Wednesday, 2 April 2014

ST.VINCENT - St. Vincent

Highlights: Prince Johnny, Huey Newton, Digital Witness

7/10

God. People just love her, don’t they. But before I get to the merits of St. Vincent’s latest, please take a listen to this. Now listen to this album. Now tell me what you think.

Twisted pop music. If it’s not genuine, it might sound like you’re trying too hard. You pull your socks up, way up, and they snap. It’s not pretty. “Rattlesnake”, the opening song here, clanks and clatters and then suddenly it’s over. Excuse me? Where’s the punchline? Instead, she should have opened the album with the funky post-punk of “Birth In Reverse”. More than anything on St. Vincent, the song proves that the collaboration with David Byrne left a lasting impression on her. Also, “Oh what an ordinary day; take out the garbage, masturbate” is a huge opening line. “Prince Johnny” is the sort of stuff Lana Del Rey would record – if Lana Del Rey was about substance rather than style. “Huey Newton” starts as a haunting ballad with a lovely watery keyboard line and then becomes all noisy and tastefully abrasive.
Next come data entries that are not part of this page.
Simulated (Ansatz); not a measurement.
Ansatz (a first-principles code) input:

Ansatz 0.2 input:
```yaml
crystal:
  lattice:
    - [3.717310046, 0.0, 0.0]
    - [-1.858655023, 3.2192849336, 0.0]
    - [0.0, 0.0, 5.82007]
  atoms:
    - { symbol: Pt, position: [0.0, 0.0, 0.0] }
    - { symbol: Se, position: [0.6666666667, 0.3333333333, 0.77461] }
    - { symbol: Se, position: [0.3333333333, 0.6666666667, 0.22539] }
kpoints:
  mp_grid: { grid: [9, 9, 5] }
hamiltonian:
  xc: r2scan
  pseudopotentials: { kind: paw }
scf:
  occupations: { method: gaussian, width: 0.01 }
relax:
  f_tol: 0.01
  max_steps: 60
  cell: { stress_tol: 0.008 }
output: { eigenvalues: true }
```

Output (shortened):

Unfortunately, Annie Clark isn’t a great songwriter. St. Vincent is a good album, but the lady just doesn’t have that many remarkable songwriting chops. It’s clever, inventive, but you feel the effort. She tries so goddamn hard to make it clever and inventive, and as a listener I feel compromised. After the soulful and surprisingly straightforward “I Prefer Your Love” (‘…to Jesus’), the thing becomes very messy. Good choruses are mixed with go-nowhere verses and desperate attempts at being idiosyncratic. Having said that, “Severed Crossed Fingers” is a great closer. 

An impressive, self-consciously smart record, but Christ what a suffocating listen. She won’t give you a chance to breathe, and she won’t give you a single sensation you won’t get from a far superior Kate Bush album. Still, a seven. Some things are for admiration rather than love.